Opencl size of local memory has impact on speed?

Question

This answer assumes you want to eventually reduce your histogram all the way down to 256 int values. You call the kernel with as many work groups as you have compute units on your device, and group size should be (as always) a multiple of CL_KERNEL_PREFERRED_WORK_GROUP_SIZE_MULTIPLE on the device.

__kernel void histogram(__global struct gray * input, __global int * global_hist){
  int group_id = get_group_id(0);
  int num_groups = get_num_groups(0);
  int local_id = get_local_id(0);
  int local_size = get_local_size(0);

  volatile __local int histogram[256];

  int i;
  for(i=local_id; i<256; i+=local_size){
    histogram[i] = 0;
  }

  int rowNum, colNum, value, global_hist_offset

  for(rowNum = group_id; rowNum < 1080; rowNum+=num_groups){
    for(colNum = local_id; colNum < 1920; colNum += local_size){
      value = input[rowNum*1920 + colNum].i;
      atomic_inc(histogram[input]);
    }
  }

  barrier(CLK_LOCAL_MEM_FENCE);
  global_hist_offset = group_id * 256;
  for(i=local_id; i<256; i+=local_size){
    global_hist[global_hist_offset + i] = histogram[i];
  }

}

Each work group works cooperatively on one row of the image at a time. Then the group moves on to another row, calculated using the num_groups value. This will work well no matter how many groups you have. For example, if you have 7 compute units, group 3 (the forth group) will start on row 3 in the image, and then every 7th row thereafter. Group 3 would compute 153 rows in total, and its final row would be row 1074. Some work groups may compute 1 more row -- groups 0 and 1 in this example.
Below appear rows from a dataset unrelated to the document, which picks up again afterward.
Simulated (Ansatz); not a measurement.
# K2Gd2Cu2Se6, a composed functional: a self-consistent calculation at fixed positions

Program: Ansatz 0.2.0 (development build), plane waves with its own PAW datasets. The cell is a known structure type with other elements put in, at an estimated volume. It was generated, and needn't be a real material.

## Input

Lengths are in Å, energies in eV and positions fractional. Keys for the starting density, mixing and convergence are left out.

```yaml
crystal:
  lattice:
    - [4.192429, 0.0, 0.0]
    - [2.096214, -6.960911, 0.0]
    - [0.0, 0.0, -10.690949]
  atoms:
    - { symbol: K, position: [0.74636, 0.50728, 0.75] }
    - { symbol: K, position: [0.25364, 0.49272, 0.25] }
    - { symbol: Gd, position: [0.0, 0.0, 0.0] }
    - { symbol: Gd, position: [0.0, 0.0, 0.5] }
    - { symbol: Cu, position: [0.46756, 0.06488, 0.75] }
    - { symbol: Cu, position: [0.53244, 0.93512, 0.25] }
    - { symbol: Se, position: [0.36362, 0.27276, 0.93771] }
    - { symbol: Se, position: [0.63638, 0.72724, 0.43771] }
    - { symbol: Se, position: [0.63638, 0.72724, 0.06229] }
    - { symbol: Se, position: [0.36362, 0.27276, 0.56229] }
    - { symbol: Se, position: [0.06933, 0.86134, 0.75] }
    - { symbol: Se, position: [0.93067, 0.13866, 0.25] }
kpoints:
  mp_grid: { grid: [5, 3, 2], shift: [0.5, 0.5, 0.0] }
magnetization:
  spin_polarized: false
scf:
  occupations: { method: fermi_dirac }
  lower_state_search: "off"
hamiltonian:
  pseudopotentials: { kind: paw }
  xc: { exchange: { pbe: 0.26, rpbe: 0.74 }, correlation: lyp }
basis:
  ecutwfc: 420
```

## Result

The same interlacing is done within the work group when looking at the columns of the image. in the colNum loop, the Nth work item starts at column N, and skips ahead by local_size columns. The remainder for this loop shouldn't come in to play as often, because CL_KERNEL_PREFERRED_WORK_GROUP_SIZE_MULTIPLE will likely be a factor of 1920. Try all work group sizes from (1..X) * CL_KERNEL_PREFERRED_WORK_GROUP_SIZE_MULTIPLE up to the maximum work group size for your device.

One final point about this kernel: the results are not identical to your original kernel. Your global_hist array is 1080 * 256 integers. The one I have needs to be num_groups * 256 integers. This helps if you want a full reduction, because there is much less to add after the kernel executes.